I have been studying a course of Programming Language Constructs and i have to write
a language report on any chosen programming language. I chose CUDA as a
language as described at the link below: Can CUDA language open up parallel processing?
But after reading some tutorials about the language i am a little confused as
according to my understanding CUDA is an architecture built for programming
massively parallel devices (i.e. GPUs) and CUDA itself provides the environments
and libraries required to develop CUDA programs … but i think that CUDA is not
a Programming language as it does not introduce any new programming constructs
to C language (I can be wrong here) as i have only observed that it provides some
API extensions to the basic C language. So i need your guidance whether CUDA can
be regarded as a programming language and if it does what are the new basic constructs
that it includes other than API extensions to C.
I have to focus my report on the following aspects:
design goals and a brief background history
paradigm belonging
the data type concept
expressions and operators
control structures
structuring possibilities
input and output
application areas
implementations and other aspects
a simple program example
Any guidance and useful links regarding the information related to the aspects of CUDA
given above would be help for me to understand CUDA and compile my report. THANX :)
CUDA is an architecture, not a programming language. However, an intermediate language called PTX has been developed for use with the CUDA system that may be useful for you to research. There are constructs such as thread barriers included in PTX (and the API extensions in C) that are not available in ANSI C, and are specific to the parallel nature of the architecture.
EDIT: Take some time to sit down and read through the first few chapters of the programming guide (available in the CUDA SDK or Toolkit, I can’t remember which). That should give you most or all of the information you need.

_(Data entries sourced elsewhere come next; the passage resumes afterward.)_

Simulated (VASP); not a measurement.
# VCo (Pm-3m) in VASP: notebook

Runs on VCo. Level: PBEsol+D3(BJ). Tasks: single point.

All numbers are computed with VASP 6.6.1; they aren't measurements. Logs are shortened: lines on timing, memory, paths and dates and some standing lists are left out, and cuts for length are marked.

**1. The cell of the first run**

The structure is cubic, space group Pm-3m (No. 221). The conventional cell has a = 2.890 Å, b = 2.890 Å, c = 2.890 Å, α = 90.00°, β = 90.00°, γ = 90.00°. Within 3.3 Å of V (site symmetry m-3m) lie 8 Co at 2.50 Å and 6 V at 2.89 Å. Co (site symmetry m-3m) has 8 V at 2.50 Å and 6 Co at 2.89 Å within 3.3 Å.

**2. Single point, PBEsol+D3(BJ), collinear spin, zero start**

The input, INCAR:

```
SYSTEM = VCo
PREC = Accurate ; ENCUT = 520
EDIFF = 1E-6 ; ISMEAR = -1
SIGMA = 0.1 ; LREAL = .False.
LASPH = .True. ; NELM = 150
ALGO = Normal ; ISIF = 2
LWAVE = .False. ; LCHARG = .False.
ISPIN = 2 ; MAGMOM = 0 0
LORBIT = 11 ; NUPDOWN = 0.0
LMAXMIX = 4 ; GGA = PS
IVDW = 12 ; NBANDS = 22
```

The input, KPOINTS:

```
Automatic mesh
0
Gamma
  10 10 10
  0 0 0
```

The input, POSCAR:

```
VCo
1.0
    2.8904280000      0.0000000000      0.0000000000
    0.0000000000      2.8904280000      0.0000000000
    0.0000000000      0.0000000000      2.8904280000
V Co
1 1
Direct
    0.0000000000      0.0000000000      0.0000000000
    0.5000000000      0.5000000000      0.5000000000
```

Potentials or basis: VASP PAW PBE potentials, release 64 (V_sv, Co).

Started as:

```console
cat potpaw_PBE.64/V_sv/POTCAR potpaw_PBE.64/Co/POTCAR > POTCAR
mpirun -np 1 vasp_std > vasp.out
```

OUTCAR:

if its an architecture only then why it is mentioned as a “language” across different articles on the internet as i mentioned in the first post? Is it a misunderstanding ?
@PTX
PTX = Parallel Thread Execution
as it says :
"This document describes PTX, a low-level parallel thread execution virtual machine and
instruction set architecture (ISA). PTX exposes the GPU as a data-parallel computing device."
Later in chapter 4 it defines the syntax of language … is it the language with no name or can i call it PTXL (Parallel Thread Execution Language) ???
From Wikipedia PTX: “an intermediary assembler language between high level code and that which is sent to the GPU (in Nvidia’s CUDA programming model)”
Is this the programming guide you are referring to ?
Yup, that’s it. If you read that thoroughly, it should answer most of your questions. If not, at least you’ll have more background information to base your research decisions on.
This misunderstanding is because of a proxy marketing war against nvidia.
Rivals say CUDA is difficult language to learn… Thats y NVIDIA was forced to market CUDA as “CUDA - A C like language”. In fact, it is never a language as profquail pointed out. It is an architecture.
from [url=“http://www.nvidia.com/object/cuda_what_is.html”]http://www.nvidia.com/object/cuda_what_is.html[/url] :
“NVIDIA® CUDAâ„¢ is a general purpose parallel computing architecture that leverages the parallel compute engine in NVIDIA graphics processing units (GPUs) to solve many complex computational problems in a fraction of the time required on a CPU. It includes the CUDA Instruction Set Architecture (ISA) and the parallel compute engine in the GPU. To program to the CUDAâ„¢ architecture, developers can, today, use C, one of the most widely used high-level programming languages, which can then be run at great performance on a CUDAâ„¢ enabled processor. Other languages will be supported in the future, including FORTRAN and C++.”
To me, CUDA is an architecture that is implemented on NVIDIA’s GPUs. But in everyday use when I say “CUDA” I might mean the language (extended C) or even the entire environment (language, architecture, GPU, compiler, all of it). It seems to me that this inconsistency in semantics carries through to the official documentation, publications, university classes and other places when one might encounter the word “CUDA”. This might be a good thing for people who demonstrate it, for example at tech conferences or marketing meetings - they can say “CUDA this” and “CUDA that” without being too anal about what’s what. Just covering the whole concept of programming NVIVIDA cards. It can be a pain for people who want to be precise in, for example, their scientific papers.
No, it’s the other way around. NVIDIA claims it is NOT a new language, just C, while others point out that the Runtime API obviously constitutes a new language (which is a good thing).
However, the “CUDA Language” is not interesting. It is C++ with a few simple extensions that tie into the GPU programming model. From what you posted of your assignment, you should find a truly interesting language. I suggest Boo, Nemerle, or D. These are the most advanced practical languages out right now, I would say.
I vote for NESL. Then again, I always vote for NESL.
Also, I would argue that the language component of CUDA is uninteresting (C plus like 10 keywords or whatever, only a few of which you’ll use 99% of the time), but the execution model of CUDA is pretty interesting (especially its relation with computer architecture and how the architecture and the model have influenced one another over the years).